A thorough understanding of these mechanisms is essential to enable further improvements, and computational studies conducted using the National Energy Research Scientific Computing Center (NERSC) at Lawrence Berkeley National Laboratory have produced critical new insights. Chris Van de Walle’s group at the University of California, Santa Barbara (UCSB) has reported these breakthroughs in two recent papers: X. Zhang, J.-X. Shen, W. Wang, and C. G. Van de Walle, ACS Energy Lett. 3, 2329 (2018) and J.-X. Shen, X. Zhang, S. Das, E. Kioupakis, and C. G. Van de Walle, Adv. Energy Mater. 8, 1801027 (2018).

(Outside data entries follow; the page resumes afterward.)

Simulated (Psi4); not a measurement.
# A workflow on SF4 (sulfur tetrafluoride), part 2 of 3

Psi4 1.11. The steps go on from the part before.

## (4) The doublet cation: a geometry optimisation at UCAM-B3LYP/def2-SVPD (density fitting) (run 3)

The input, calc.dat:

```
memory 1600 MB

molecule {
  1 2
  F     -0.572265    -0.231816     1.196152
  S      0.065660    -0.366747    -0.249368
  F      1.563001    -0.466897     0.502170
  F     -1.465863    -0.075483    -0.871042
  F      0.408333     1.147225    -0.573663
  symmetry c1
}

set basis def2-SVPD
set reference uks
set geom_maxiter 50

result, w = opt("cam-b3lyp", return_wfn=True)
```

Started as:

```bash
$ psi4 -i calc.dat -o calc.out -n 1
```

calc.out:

Hybrid perovskites are a group of materials that combine organic molecules with an inorganic framework in a perovskite lattice structure.  A number of research groups previously attributed the high efficiency of the hybrid perovskites to an indirect band gap originating from strong spin-orbit coupling. It was argued that the indirect nature of the gap suppresses radiative recombination between electrons and holes and thus minimizes undesirable carrier recombination. UCSB postdoc Xie Zhang and PhD student Jimmy-Xuan Shen (who has since graduated) demonstrated that this was incorrect by developing a cutting-edge, first-principles approach to accurately determine the spin texture of the band edges and quantitatively compute the radiative recombination rates. For methylammonium lead iodide (the prototype hybrid perovskite commonly referred to as MAPI) they found that the radiative recombination is actually as strong as in conventional direct-gap semiconductors.

“This result should put an end to misguided attempts to analyze and design device characteristics based on erroneous assumptions about the recombination rate,” said Zhang.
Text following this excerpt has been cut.